Telemetry for Open Source

Thu, Sep 3, 2015

What’s the biggest difference between offering some functionality as an open source library, and in offering it as an HTTP API? To me the single biggest difference is that running a web service lets you instrument whats users are using, and collect telemetry, while shipping an open source library doesn’t.

For a combination of social and technical reasons, the open source community has basically never added instrumentation to libraries which reports back to its authors on how it’s being used. The result is that open source maintainers have considerably less information about what their users do with their product than their peers writing web services.

I want to highlight just a few places where having the ability to collect usage metrics would go a long way to improving the quality of open source:

Deprecations

For a variety of reasons, from time to time, libraries deprecate functionality. Unfortunately, right now open source maintainers have no data to inform how disruptive a deprecation cycle is. Maintainers have only their own instinct, or extreme non-representative surveys, to inform how many users are affected by a deprecation.

In a world where open source libraries were highly instrumented, maintainers could start by adding metrics on how often a feature they wanted to deprecate was used. This would give a baseline on current usage. Maintainers could then introduce deprecation warnings in the program and try to publicize the deprecation. Finally, only when usage dropped below a threshold would the deprecated functionality be removed.

This would provide a considerably better experience both for maintainers, who could use actual data to make decisions, as well as for users who would be less likely to inadvertently find themselves in the middle of a highly disruptive breakage.

Other library version

An extremely common question that faces open source maintainers is “What versions of other software are my users using?” This is everything from what version of Python, what version of another Python library, or what version of a system library? For pyca/cryptography we are constantly faced with the issue of supporting a wide variety of OpenSSL versions.
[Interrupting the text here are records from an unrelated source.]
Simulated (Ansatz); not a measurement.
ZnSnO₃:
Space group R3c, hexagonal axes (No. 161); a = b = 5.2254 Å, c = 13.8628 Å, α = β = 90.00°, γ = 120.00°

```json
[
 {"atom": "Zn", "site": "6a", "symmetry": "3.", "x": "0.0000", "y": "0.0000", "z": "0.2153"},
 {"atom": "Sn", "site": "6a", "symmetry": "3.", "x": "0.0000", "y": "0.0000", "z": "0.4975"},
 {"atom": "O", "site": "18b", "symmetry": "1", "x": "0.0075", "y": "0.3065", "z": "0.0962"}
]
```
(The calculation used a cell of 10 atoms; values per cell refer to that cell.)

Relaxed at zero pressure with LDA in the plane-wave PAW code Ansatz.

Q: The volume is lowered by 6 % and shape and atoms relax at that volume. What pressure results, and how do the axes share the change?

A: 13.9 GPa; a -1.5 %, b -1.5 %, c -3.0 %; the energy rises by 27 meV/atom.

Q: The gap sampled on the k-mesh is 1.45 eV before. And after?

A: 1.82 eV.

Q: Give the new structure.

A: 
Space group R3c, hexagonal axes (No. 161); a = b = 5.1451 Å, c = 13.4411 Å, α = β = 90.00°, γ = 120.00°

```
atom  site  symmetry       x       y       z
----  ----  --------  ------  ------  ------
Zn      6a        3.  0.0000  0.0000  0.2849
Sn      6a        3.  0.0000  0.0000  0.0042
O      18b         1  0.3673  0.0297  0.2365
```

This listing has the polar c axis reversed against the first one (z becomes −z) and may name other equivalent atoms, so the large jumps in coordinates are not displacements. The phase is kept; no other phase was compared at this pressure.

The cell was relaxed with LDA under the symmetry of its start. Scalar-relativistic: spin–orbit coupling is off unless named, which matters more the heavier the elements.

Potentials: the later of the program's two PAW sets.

Unfortunately we have no data on what versions most of our users are on. As a result we hear exclusively from users who experience compatibility problems, most of whom are using outrageously out of date versions of OpenSSL.

If we had actual data on what real users used, we could craft a much better compatibility policy that ensured large swaths of our users were supported, without burdening the project by supporting tiny minorities.

Feature usage

Lots of open source projects claim to be targeting “80/20” use cases. Write 20% of the code, serve 80% of the users. However, once again, there’s basically never any data to support their ideas about which features users actually need.

Armed with better data about which features are used, and which features aren’t, projects would have the opportunity to craft better APIs, which address the actual problems users have.

How we got here

I mentioned that there are technical and social reasons we got here.

The social reasons are complex. While some open source projects do report telemetry, they are universally end-user facing and supported by large companies (e.g. Firefox). Community developed open source projects come out of an ethos that, by and large, does not approve of software phoning home for any reason.

The technical reasons are simplistic. There’s a lack of tooling, meaning that for any one project to instrument itself, they need to invest considerable up front effort. Further, a lot of the value that could be derived here would be in dynamic languages. They do not have a compile time phase where many of these statistics could be reported. Instead, statistics need to be collected and reported at runtime which increases the chances that the metrics collection would disrupt normal functionality.

Both of these can be addressed largely by building common tooling that is used by many projects. This would give many advantages such as being able to aggregate reporting across many libraries to minimize network traffic, and sufficient scale that would justify investment in privacy preserving algorithms.

Conclusion

Right now, open source maintainers have almost no data about how their libraries are used with which to make decisions. The result is a lot of guess-work, and deferring to a loud minority at the expense of the overwhelming majority.

If a culture emerged of users being okay with open source projects phoning home with using statistics, and with open source projects using these to inform decisions projects would be able to deliver better results.